Vance Morrison's excellent MSDN article from a few months back talks about why double checked locking is guaranteed to work on the CLR v2.0, and why it is one of the few safe lock-free mechanisms on the runtime. He also sent an email to the develop.com mailing list a while back explaining why this pattern wasn’t guaranteed to work on the ECMA memory model. We did quite a bit of implementation work and testing to tame the crazy memory model of IA-64 on 2.0. (Note that none of this is in the ECMA specification, so if you’re worried about CLI compatibility, beware.)
These modifications not only enable the double checked locking pattern, but also prevent constructors from publishing the newly allocated object before their state has been initialized, as I mentioned in my PDC presentation on concurrency last year. We accomplish this by ensuring writes have 'release' semantics on IA-64, via the st.rel instruction. A single st.rel x guarantees that any other loads and stores leading up to its execution (in the physical instruction stream) must have appeared to have occurred to each logical processor at least by the time x's new value becomes visible to another logical processor. Loads can be given 'acquire' semantics (via the ld.acq instruction), meaning that any other loads and stores that occur after a ld.acq x cannot appear to have occurred prior to the load. The 2.0 memory model does not use ld.acq’s unless you are accessing volatile data (marked w/ the volatile modifier keyword or accessed via the Thread.VolatileRead API). This can lead to some subtle problems.

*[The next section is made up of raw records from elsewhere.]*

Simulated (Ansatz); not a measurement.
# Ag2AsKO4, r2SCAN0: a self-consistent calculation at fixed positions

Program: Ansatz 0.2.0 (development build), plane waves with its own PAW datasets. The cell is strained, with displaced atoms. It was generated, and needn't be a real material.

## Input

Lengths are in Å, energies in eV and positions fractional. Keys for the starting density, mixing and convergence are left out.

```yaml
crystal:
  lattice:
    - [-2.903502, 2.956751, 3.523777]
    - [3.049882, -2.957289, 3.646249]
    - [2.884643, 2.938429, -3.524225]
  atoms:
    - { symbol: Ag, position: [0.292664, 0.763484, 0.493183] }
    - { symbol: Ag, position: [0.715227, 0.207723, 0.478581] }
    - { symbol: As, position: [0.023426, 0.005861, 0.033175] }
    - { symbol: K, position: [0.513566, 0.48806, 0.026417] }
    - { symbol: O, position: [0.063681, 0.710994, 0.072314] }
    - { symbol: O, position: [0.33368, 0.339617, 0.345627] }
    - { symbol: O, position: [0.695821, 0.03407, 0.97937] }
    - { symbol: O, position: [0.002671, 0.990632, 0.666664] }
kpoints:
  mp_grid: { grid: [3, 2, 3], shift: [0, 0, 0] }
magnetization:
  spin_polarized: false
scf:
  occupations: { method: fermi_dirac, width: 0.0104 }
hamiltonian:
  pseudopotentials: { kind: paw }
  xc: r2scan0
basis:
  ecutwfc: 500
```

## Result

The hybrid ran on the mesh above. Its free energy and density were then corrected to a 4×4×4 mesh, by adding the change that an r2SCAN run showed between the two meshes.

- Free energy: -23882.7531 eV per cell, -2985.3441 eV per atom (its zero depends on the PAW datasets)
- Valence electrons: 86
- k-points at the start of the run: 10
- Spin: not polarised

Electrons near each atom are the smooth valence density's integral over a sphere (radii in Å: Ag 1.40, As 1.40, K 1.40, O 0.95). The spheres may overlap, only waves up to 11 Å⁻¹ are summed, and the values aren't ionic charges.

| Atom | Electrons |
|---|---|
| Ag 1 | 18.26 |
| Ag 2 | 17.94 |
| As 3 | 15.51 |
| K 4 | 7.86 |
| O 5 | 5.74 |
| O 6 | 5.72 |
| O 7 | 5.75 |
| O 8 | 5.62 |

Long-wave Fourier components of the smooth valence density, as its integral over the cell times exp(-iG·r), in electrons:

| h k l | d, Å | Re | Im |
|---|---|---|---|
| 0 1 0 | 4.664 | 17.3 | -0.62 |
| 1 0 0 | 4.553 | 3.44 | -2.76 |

For example, a slight variant of the double checked lock will not work under our model:
class Singleton {
private static object slock = new object();
private static Singleton instance;
private static bool initialized;
private Singleton() {}
public Instance {
get {
if (!initialized) {
lock (slock) {
if (!initialized) {
instance = new Singleton();
initialized = true;
}
}
}
return instance;
}
}
}
You might have decided to use this pattern to determine whether to initialize a value-type, since checking the variable for null isn’t possible. If you had some more complex set of state, perhaps you want to use a single Boolean rather than checking, say, 10 separate variables to see if they have each been initialized. Whatever your reasoning, as written the above code is prone to a subtle race condition.
The problem here is that both reads of initialized and instance do not have 'acquire' semantics. Thus, instance could appear to have been read before initialized, e.g. as follows:
| Time |
Thread A |
Thread B |
| 0 |
|
Reads instance as null |
| 1 |
Reads initialized as false |
| 2 |
Sets instance to ref to new obj |
| 3 |
Sets initialized to true |
| 4 |
Uses instance (initialized) |
| 5 |
|
Reads initialized as true |
| 6 |
|
Uses instance (null!) |
Thread B ends up returning a null reference. If a caller tried to use it, they might encounter a spurious NullReferenceException, the cause of which is incredibly hard to debug. For example:
void f() {
Singleton s = Singleton.Instance;
s.DoSomething(); // Boom!
}
For this to have happened, Thread B would have had to read instance entirely out of order. It might have done so for any number of reasons. If it recently executed some code that pulled it into cache—either directly or due to locality—it isn’t required to invalidate the cache with non-acquire reads, even though it observed a new write with release semantics, because it's as if the load was moved before the load of initialized. Or superscalar execution might perform branch prediction and retrieve the value of instance, assuming that initialized will be false, pulling it into cache ahead of the read of initialized. Again, because it is a non-acquire read, this is a valid thing to do. If it reads initialized as true, its prediction was actually correct, and it just returns the null value that was pre-fetched. It might even be the case that a compiler along the way moved the read, which is also entirely legal with our memory model.
One possible solution for this is to employ a volatile-read on the first read of the initialized variable, prohibiting the read of instance from moving prior to the read of initialized. Control dependency prevents us from having to use a volatile-read for the reads of both variables.
class Singleton {
private static object slock = new object();
private static Singleton instance;
private static int initialized;
private Singleton() {}
public Instance {
get {
if (Thread.VolatileRead(ref initialized) == 0) {
lock (slock) {
if (initialized == 0) {
instance = new Singleton();
initialized = 1;
}
}
}
return instance;
}
}
}
You could have instead inserted a call to Thread.MemoryBarrier instead, which is a two way memory-fence, in between if-block and the read of instance, but the cost of a barrier is generally higher than both a st.rel and ld.acq because it affects surrounding instructions and movement in both directions.
The take-away here is not that you must understand the specifics of how cache coherency, speculative execution, and our memory model interact. Rather, it should be that once you venture even slightly outside of the bounds of the few "blessed" lock-free practices mentioned in the article mentioned above, you are opening yourself up to the worst kind of race conditions. Using locks is a simple way to avoid this pain. And hopefully someday in the future, transactional memory will enable performant execution of code with lock elision techniques that lead to the performance of lock-free code, but without any of the mental illness that such techniques have been proven to cause.